Water Engineering and Development Centre

The velocity gradient tensor in turbulence


WEDC Staff involved: Chris Keylock


Summary of project activities

The Navier-Stokes equations govern the behaviour of the flow of air and water. It is often useful to take the spatial derivative of these equations to obtain the velocity gradient tensor (VGT). This has the nice property that it incorporates the incompressibility condition.

Classically, the VGT is then studied in terms of the strain rate and rotation rate components or its eigenvalues, or invariants. For example, flow structures in a turbulent flow over bedforms are visualised in the figure below using the second invariant of the VGT. We have developed an alternative approach to the analysis of the VGT. So far, we have been working on the implications for idealised cases, with a view of moving towards more application-based research.

Above: An examination of one component of the vorticity field within coherent flow structures for a turbulent flow over bed-forms. The coherent structures are extracted using the second invariant of the velocity gradient tensor.

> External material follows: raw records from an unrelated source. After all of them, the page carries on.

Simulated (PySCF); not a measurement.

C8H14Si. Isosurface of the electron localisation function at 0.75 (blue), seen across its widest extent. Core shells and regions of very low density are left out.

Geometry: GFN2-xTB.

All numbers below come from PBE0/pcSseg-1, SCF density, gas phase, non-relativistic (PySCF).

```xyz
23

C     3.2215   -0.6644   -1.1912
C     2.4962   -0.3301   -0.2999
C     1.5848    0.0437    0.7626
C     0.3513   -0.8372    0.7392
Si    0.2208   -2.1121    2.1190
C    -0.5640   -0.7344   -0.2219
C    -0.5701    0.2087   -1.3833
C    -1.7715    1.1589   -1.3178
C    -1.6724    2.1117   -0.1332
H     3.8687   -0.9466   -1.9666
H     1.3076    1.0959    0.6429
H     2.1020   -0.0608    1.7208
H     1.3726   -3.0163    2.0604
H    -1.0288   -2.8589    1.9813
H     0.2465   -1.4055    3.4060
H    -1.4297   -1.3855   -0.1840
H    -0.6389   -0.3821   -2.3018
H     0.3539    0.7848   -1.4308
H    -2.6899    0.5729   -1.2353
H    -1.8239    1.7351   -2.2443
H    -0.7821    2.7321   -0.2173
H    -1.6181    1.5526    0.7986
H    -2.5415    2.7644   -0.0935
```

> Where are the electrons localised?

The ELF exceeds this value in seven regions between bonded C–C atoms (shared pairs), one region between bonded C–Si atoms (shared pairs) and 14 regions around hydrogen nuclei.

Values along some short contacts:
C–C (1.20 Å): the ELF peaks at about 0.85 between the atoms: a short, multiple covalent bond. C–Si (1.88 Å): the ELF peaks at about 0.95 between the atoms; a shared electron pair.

Summary of project outcomes and impact

We have a number of potentially important results so far:

  • At small scales (of the order of the Kolmogorov scale), the contribution of the non-normal component to the dynamics is of similar magnitude to the normal (eigenvalue-related part).
  • We have clarified why it is that the vorticity tends to align with the intermediate eigenvector of the strain rate tensor, and have used our approach to explain why turbulence tends to form disc-like, rather than rod-like flow structures.